I often wish we had a star trek society where people would work on things that benefitted society in some way, instead of for money. It would have much more meaning because your talents would benefit other people, not corporations.
Someone who likes to draw would just draw and become appriciated for having great art, much like open source works today. Or if you enjoy making beautiful furniture, or robots.
What is destroying us is that we all work for being rewarded by money, not for appriciation from our peers. For me personally, the appriciation i get for working on open source projects is enough to keep me going and being happy with the work.
Some people say that most people would do nothing if they didn’t have to work. I think they would want to do something. Because almost everyone would want to feel they have a purpose besides just existing. That is why we feel empty now at most jobs.
Well first you need guaranteed food, shelter and safety for everyone, so people don’t feel existential pressures. Which means you have to start with utopia before expanding on the ideas you present…
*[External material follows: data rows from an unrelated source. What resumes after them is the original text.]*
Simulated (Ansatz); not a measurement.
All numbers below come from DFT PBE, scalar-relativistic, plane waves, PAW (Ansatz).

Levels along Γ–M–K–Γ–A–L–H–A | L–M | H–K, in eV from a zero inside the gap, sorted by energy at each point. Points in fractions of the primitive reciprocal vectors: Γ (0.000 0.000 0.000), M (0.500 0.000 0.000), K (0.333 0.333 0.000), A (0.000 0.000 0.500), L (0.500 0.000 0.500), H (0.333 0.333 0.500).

It’s an interesting article, I couldn’t help but think of how “Pirate Speak” really comes from Robert Newton’s acting in a famous Disney movie. So while it predates big tech’s debasement of culture it’s still a “top down” artifact, in a way. I guess you could say it came from a creative decision of an artist (Newton adapting his native accent) and initially caught on for good fun rather than for profit. So far less cynical than the radioactive shit getting pumped out now, if for no other reason than in the 1950s Disney hadn’t figured that shit out yet.
Newton’s Long John Silver was a solid enough performance to warrant a sequel / spin-off, so TTAPD would be like a day to honor Bela Lugosi’s Dracula or even James Earl Jones’ Darth Vader.
These people have absolutely made their mark on American culture.
Black Friday, the shopping day is a gimmick taking advantage of an already popular shopping day. Not necessarily the most popular or most profitable or even the worst day for shopper shennanigans and violence. But then, it’s difficult for capitalist phenomena to not be turned into gimmicks used to market more sales.
Black Friday, the shopping day is a gimmick
And one that’s been exported to other countries who don’t even have the same national holiday adjacent to that friday giving people the excuse to shop more on that particular day.
Here it’s nothing but a cynical corporate cash grab.
Only sheeple shop on Black Friday. An astute and correct observation.
Note the author doesn’t use the word sheeple, but “black-friday” and “cyber-monday” he argues are top-down orders to the masses to consume, and he is absolutely correct.
I’d hardly call them “orders.” I will shop for deals on both days, but that doesn’t mean I’m actually going to buy anything, especially with all the price tracking extensions available and the severe lack of actual discounts over the last few years. I will only buy things that are actually on sale and things that I actually want/need prior to me seeing them on discount.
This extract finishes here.